While most of the London property market has been subjected to turbulence over the past few years – the most obvious factor being the financial crisis beginning in 2007, although some events like the Olympics have had a positive impact too – prime property in the capital has remained as steady as ever, and continues to attract investors from home and abroad. Indeed, along with gold and the Swiss franc, high-end, prime London property is now considered to be one of the few safe havens for those with the capital to invest.

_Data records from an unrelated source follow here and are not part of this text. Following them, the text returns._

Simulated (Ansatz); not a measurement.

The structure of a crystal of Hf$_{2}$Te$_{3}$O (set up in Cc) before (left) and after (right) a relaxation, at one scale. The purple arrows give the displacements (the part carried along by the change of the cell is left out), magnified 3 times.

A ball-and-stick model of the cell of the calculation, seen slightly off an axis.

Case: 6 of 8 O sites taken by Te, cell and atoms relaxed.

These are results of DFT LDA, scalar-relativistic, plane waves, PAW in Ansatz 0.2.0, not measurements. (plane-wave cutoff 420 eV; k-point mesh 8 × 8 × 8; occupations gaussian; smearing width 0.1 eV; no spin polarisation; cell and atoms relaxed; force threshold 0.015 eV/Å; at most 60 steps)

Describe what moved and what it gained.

In June, property consultancy Savills issued a report showing that price growth in prime central London slowed to 0.4 per cent in the quarter between March and June this year – perhaps something of a let-down after the impressive five per cent growth in the same period last year. However, closer examination of the figures reveals that prices in Chelsea, Mayfair, Belgravia and Knightsbridge all rose by more than one per cent, while those in Marylebone, Notting Hill, Kensington and Holland Park dragged the overall figure down.
This illustrates the value of investors understanding local drivers – even in a relative micro-market like prime London. For instance, sales of new build property designed for high net worth individuals have been particularly strong, representing 15 per cent of all £5 million+ sales in the last quarter.
“Overseas buyers remained committed to the very best central locations, accounting for 58 per cent of buyers in the first half of 2012,” said Lucian Cook, director of Savills Research. “Here buyers looking for safe haven investments have underpinned demand.”
We examined one of London’s properties that has become so desirable during a period of financial unrest – not only for overseas professionals looking for a London base, but also for investors seeking to convert their capital into high-value bricks and mortar.
The Lawns, South Grove, Highgate N6 6BJ
Situated in the north London suburb of Highgate, The Lawns is a strikingly modern piece of architecture. This glass-fronted property, a distinctive design by Eldridge Smerin, achieved a Royal Institution of British Architects Award in 2001 and was shortlisted for the Stirling prize in the same year.
Designed to maximise natural light amid luxurious surroundings, The Lawns has been described by critics as an “impeccably detailed jewel” and “an exemplar of how the 21st-century house can be incorporated into historic conservation areas”. While undeniably contemporary, the property is built around the core of a 1950s house by Leonard Manasseh, which was in turn constructed on Victorian foundations, resulting in a multi-layered building that emphasises transparency and open space.
The Lawns offers internal accommodation of approximately 5,627 sq ft over four floors, including a master bedroom, five guest bedrooms, a Bulthaup kitchen and four bath and shower rooms. A stunning open-plan studio, with access to a south-facing terrace, occupies the entire second floor. The finest natural building materials, including York stone and oak, were specified throughout the property.
While The Lawns offers extensive views of the London skyline, its own grounds are no less impressive: a water feature by William Pye adorns the rear garden, which is flanked by two patios. In the front, protection is provided by two sets of electronic gates and a door entry system, while a screen of evergreen oaks and birch offers elegantly natural privacy.
The Lawns is situated at one of the highest points in London and has excellent links to the city’s most beautiful open spaces, being close to Hampstead Heath, Waterlow Park and Highgate Wood. Highgate School, one of London’s leading independent institutions, is a short walk away and shops, restaurants, pubs and the Upstairs at the Gatehouse theatre can all be found in the local area.